The Battle Over Dinosaur: Birth Of Modern Environmentalism 6

September 23rd, 2010 by David Leland Hyde Leave a reply »

Ansel Adams Advises Philip Hyde On His Struggles While Action Is On Hold To Keep Dams Out Of National Parks

(Continued from previous blog post in the category, “Excerpts of New Book” blog post titled, “The Battle Over Dinosaur: Birth Of Modern Environmentalism 5.”)

Split Mountain Sandstone Reefs, Dinosaur National Monument, Colorado-Utah, 1951 by Philip Hyde.

In 1951, the Sierra Club and Wilderness Society sent my father landscape photographer Philip Hyde on the world’s first conservation photography assignment. Ansel Adams and Cedric Wright contributed photographs to campaigns in the 1940s, but Philip Hyde was the first ever sent on assignment. As a result of Philip Hyde’s trip to Dinosaur National Monument in Northwestern Colorado and Utah, he and Martin Litton became photographers for the first book published for a conservation cause: “This Is Dinosaur: Echo Park Country” edited by Wallace Stegner.

Philip Hyde went to Dinosaur National Monument in 1951, but “This Is Dinosaur: Echo Park Country” did not come out until four years later while the Sierra Club worked on other projects. During those years finances were bleak for Ardis and Philip Hyde even though Sierra Club, Wilderness Society and other conservation leaders had seen Philip Hyde’s photographs of Dinosaur National Monument in 1951. “Ansel praised my work to them to the point of embarrassment,” Philip Hyde said. “But nobody was ready to fund a project to use the photographs to protect the National Monument and thereby the whole National Park System.”

In 1951 Philip Hyde’s photographs not only circulated among environmental leaders, they toured national museums and libraries. Earlier that year Martin Litton began writing articles against the Upper Colorado River Storage project in the Los Angeles Times. “The people of Los Angeles opposed the Upper Colorado River Storage Project because it would take water away from California and give it to Arizona, Utah and Colorado,” Martin Litton explained. Martin Litton wrote extensively about the damage to the Colorado River ecosystem that would be wrought by the dams and of the unique beauty of Dinosaur National Monument’s canyons.

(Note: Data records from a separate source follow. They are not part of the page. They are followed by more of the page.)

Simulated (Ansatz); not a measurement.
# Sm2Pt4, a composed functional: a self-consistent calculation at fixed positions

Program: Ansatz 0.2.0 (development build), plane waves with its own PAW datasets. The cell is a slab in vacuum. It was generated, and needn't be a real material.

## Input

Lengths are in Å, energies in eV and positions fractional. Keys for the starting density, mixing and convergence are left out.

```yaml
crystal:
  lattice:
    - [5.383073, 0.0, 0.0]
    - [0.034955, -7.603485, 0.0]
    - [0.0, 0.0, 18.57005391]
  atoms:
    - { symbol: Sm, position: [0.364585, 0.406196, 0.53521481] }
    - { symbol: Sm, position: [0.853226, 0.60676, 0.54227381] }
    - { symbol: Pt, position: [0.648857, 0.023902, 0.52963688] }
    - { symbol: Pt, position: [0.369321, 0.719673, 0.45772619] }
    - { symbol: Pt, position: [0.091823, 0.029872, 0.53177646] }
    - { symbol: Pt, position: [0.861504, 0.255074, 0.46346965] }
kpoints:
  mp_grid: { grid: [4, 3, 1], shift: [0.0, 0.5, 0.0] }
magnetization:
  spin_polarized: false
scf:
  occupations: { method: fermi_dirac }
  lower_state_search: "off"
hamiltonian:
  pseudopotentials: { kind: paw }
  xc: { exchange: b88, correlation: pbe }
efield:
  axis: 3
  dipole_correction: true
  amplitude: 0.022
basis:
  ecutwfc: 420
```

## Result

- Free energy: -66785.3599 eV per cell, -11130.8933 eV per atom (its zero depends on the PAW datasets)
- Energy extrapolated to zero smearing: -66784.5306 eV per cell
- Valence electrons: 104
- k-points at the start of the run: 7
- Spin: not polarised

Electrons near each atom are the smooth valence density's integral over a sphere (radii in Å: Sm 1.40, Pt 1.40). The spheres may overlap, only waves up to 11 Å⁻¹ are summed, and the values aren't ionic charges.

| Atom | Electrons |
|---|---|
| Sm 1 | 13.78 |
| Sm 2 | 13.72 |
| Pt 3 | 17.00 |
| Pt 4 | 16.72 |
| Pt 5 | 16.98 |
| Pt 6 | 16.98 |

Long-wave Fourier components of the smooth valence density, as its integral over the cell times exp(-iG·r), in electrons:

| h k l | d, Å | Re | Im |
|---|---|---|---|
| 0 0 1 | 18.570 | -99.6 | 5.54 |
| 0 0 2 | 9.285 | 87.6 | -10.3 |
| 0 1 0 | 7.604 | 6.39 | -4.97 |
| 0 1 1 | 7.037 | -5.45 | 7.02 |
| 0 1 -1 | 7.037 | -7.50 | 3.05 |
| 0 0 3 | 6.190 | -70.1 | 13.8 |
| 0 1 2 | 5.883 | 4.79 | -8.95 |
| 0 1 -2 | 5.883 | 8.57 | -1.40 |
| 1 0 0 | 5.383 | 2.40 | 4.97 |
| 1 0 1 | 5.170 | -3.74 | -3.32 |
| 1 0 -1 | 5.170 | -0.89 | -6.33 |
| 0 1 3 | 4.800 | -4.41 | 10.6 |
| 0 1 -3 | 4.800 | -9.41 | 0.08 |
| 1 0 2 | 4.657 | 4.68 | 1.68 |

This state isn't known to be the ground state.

The Sierra Club Debates Whether To Go National

Sierra Club leaders also watched David Brower’s rough movie footage from Yampa River and Green River trips in Dinosaur National Monument. The prospect of protecting Dinosaur set off the Sierra Club’s first major internal conflict. Would the Sierra Club reach beyond the Sierra Nevada Mountains of California? As the leaders and members began to take notice of Dinosaur’s unique beauty, debate ran hot in board meetings between those that favored a local California focus and those that favored a national focus necessary to prevent dams on the Colorado River and its tributaries. Preserving Dinosaur National Monument finally became the Sierra Club’s highest priority in 1953.

By 1953 the Hydes had survived two bleak years and were ready to move back to San Francisco or to Monterey. Philip Hyde’s personal journals exhibit misgivings, self-doubt but also faith that somehow they would make it. God or Nature would provide.

Ansel Adams On Isolation And Making A Living

In correspondence Ansel Adams told Philip Hyde that he would have a difficult time making a living defending wilderness. Here is a small part of Ansel Adams’ letter*** to Philip Hyde on May 4th, 1952:

The whole matter does not relate to Nature – it relates to you, and to the ways and means by which you can do what you want to do and at the same time, make a living. The latter is unfortunately important…

Let us look logically at your problem. We all have a great admiration and respect for you and your ideals. Your photography is very fine indeed. the jury for the Bender Awards was much impressed by your submissions… You have a deep and sincere interest in the Natural Scene… I think the basic motive is identification with principles which you honestly believe are imperative to the security of civilization.

However – to get back to the pressing problem which we have all been concerned – you must recognize the need to exist in the world and truly function. This you cannot do in isolation, or by condensing your life into a narrow pipeline of dogma. But to really know nature you must know humanity, because nature does not exist without humanity. You will never know Nature if you “escape” and bring yourself to Nature as a separate entity with separate and personal problems to solve.

I think that you are making a great mistake to isolate yourself; you really should be right in the middle of humanity – bringing them the messages of nature which are of real value.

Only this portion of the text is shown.